Current Investigations:

My practice has become increasingly process-focused, where meaning can unfold through making rather than being predetermined. Instead of solely working with a fixed image or foundational line work, I have been building my paintings by beginning with blocks of color and eventually adding line. The act of painting in this new process has become a form of research creation. This type of research generates understanding through making, where the value lies less in the finished product and more in how you got there. 

The shift in my work began by adding a paper practice, starting with smaller paper pieces then moving to larger canvas paintings. Paper, a less precious material to me, encouraged more focus on value, shape, and color with less fight for structural control. Beginning a paper practice was essential in helping me arrive at my current approach and will be important to maintain while I work on my larger pieces.  

A key development in my work has been thinking about thick and thin paint as a way of exploring time. While I am not directly putting these philosophical ideas on the canvas, I have been thinking about “thick time” and “thin time”, terms discussed in Matter and Memory by Henri Bergson. This book encouraged me to consider how material, specifically thick and thin paint, can imitate time in a more active way. Thick time is something that is complex and heady; it carries weight, both physical and emotional. Thin time feels more in flux, lighter and transitional, less considered, yet structural, these terms braided together begin to resemble the layered and unstable nature of memory.  

This knowledge has pushed me to experiment with different viscosities of paint: transparent washes with water, transparent washes with alcohol, thin opaque paint, and thick opaque paint with medium. I’ve also been using alcohol to wipe away or scrape at layers of paint previously applied. This process requires time and patience. Time to sit and think, to sit and stare at the work and respond to what is present.  

This connects to my interest in the effort of remembering, fueled by the quote from Jacquline Haprman’s, I Who Have Never Known Men. “Is there a satisfaction in the effort of remembering that provides its own nourishment, and is what one recollects less important than the act of remembering? That is another question that will remain unanswered: I feel as though I am made of nothing else”. The act of remembering promotes the idea that memory is not passive but active, physical, and laborious. Painting becomes a bodily act of remembering: moving around the canvas, scraping, layering, and responding in real time. My surfaces are beginning to hold traces of these actions. 
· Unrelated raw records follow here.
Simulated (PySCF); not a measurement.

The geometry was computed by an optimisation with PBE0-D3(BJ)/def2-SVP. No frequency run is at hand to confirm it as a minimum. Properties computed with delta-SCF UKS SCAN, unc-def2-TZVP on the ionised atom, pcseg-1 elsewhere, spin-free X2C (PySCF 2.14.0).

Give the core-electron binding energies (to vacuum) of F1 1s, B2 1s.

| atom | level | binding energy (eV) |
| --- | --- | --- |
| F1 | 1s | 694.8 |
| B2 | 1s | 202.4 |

I have been spending time looking closely at artists such as Ezra Cohen, Doron Langberg, Jennifer Packer, and Justin Ogilvie, particularly Ogilvie’s MFA work, which aligns with my interest in memory. I am still intensely interested in their processes, and how their work holds both presence and instability at the same time. Artists that are in my periphery are Jenna Gribbon, Mama Anderson, Elizabeth Peyton, Jordan Casteel, and Alice Neel. Most recently I was introduced to Richard Diebenkorn and stumbled upon Cecily Brown, both of which made me very excited by their rich and active mark making, color play, and abstraction through shape.